Based on your recent Google searches, I gather that I am not the only one drowning in beet greens, turnip greens, collar greens, chard, and kale. Earlier this week I went out to my garden and cut about 5 pounds of kale, turnip greens, and beet greens. This seemed like a manageable project. That’s when my CSA showed up with about a pound each of collards, red beet greens, yellow beet greens, spinach, and frisée. We’ll eat the spinach and frisée in salads, but realistically there are only so many hearty greens that two people can eat in a week. My solution is procrastination: preserve them and figure out how to eat them in winter.
You’ve got three basic options: freezing, dehydrating, or canning. More ambitious folks can try fermenting, like I did with my bumper crop of bok choi last year. But let’s stick with the basics here.
This is the easiest, and probably the best, solution. It’s very, very easy to freeze greens. You just blanch them, cool them in an ice bath, and freeze. I’ve got step-by-step instructions and photos here. Assuming you’ve got a good freezer, these will keep very well for a year. We used ours all winter in soups, stews, pastas, dips, and even just sauteed with garlic. They shrink dramatically when blanched—plan on about a pound of fresh greens to make about two cups.
For most people, this is the way to go. If, however, you have limited freezer space, you live in an area that experiences frequent power outages, or are planning for a future without electricity, you need other options. Alas, they’re not great. But, you asked, so here goes.

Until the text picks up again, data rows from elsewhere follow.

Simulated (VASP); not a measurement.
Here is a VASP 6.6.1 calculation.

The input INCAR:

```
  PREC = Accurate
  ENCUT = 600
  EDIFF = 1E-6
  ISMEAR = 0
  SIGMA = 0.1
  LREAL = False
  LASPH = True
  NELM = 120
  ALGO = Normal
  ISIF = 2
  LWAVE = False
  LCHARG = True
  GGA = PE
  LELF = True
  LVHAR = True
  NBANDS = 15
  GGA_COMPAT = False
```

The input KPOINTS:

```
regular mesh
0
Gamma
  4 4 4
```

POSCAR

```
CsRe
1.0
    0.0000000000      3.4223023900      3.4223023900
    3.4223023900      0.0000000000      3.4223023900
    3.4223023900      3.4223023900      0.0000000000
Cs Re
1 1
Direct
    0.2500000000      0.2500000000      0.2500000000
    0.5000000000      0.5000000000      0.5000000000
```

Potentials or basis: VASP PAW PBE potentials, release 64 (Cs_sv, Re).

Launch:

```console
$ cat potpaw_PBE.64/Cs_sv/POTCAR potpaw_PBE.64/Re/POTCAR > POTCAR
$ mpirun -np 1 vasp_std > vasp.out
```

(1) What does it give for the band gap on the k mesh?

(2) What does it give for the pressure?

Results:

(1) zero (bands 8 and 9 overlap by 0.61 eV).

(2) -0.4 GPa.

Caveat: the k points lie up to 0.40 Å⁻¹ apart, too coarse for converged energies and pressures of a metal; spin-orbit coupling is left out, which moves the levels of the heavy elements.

Are you one of those people who likes to sprinkle seaweed flakes over your rice bowl at the local health food store? Then you might like this. Steam your greens just until they’re wilted. Transfer them to dehydrator trays and dry at a low temperature (say, 110ºF) just until they’re crispy. You’ll want to keep an eye on them—within two hours, mine looked like this:
Now what, you may ask, would you do with dehydrated turnip greens? That’s an excellent question. I rehydrated some with a little bit of room temperature water, and they looked pretty good. The problem was that they had no perceptible taste. In the end, I crumbled them up and stuck them in a spice jar:
I sprinkled an entire leaf’s worth of flakes over a bowl of roasted potatoes and couldn’t tell they were there. I suspect that they’re still fairly nutritious, though, so maybe this isn’t such a bad way to incorporate hearty greens into your diet. I guess.
The things I do for science.
Yes, it is possible to can hearty greens. It requires a pressure cooker and a processing time of 1 hour, 10 minutes for pints and 1 hour, 30 minutes for quarts. Yes, you read that right. And after you’ve subjected these poor, innocent vegetables to 240ºF to more than an hour, you get this appetizing product:
The nutritional value of all of this is questionable. They taste about like you would expect them to. If, however, you have absolutely no other options and feel strongly about having a pantry full of shelf-stable vegetables, this technique will serve you well. But Lordy, do they smell bad. Here’s how you do it.
1) Bring about 3 quarts of water to a boil. You need 2 quarts for the pressure canner, plus some extra to pour over the greens.
2) Steam the greens until wilted. Cut them into manageable pieces.
3) Stuff the greens into canning jars. Add 1/2 t. salt per jar (optional) and cover with boiling water, leaving 1″ headspace. Don’t forget to remove the air bubbles. Adjust two-piece lids.
4) Transfer the jars to a rack on a pressure canner. Pour in 2 quarts of boiling water. Lock the lid into place, but do not place the regulator on the steam vent. Turn on the heat and exhaust steam from the vent for 10 minutes. Then place the regulator on the steam vent and bring the canner to 10 pounds of pressure. Start timing once the regulator starts rocking—70 minutes for pints, 90 minutes for quarts. (If this is confusing, see the step-by-step directions, with pictures, in this post.)
5) Turn off the heat and let the pressure drop of its own accord. When the pressure has dropped, remove the regulator. Now open all your windows. After waiting a few more minutes, open the lid away from your body. The pungent aroma of overcooked turnip greens will fill your house, and you’ll have all the shelf-stable greens you want. Plan on 2 to 5 pounds per pint, depending on the kind of greens involved. Um, yum?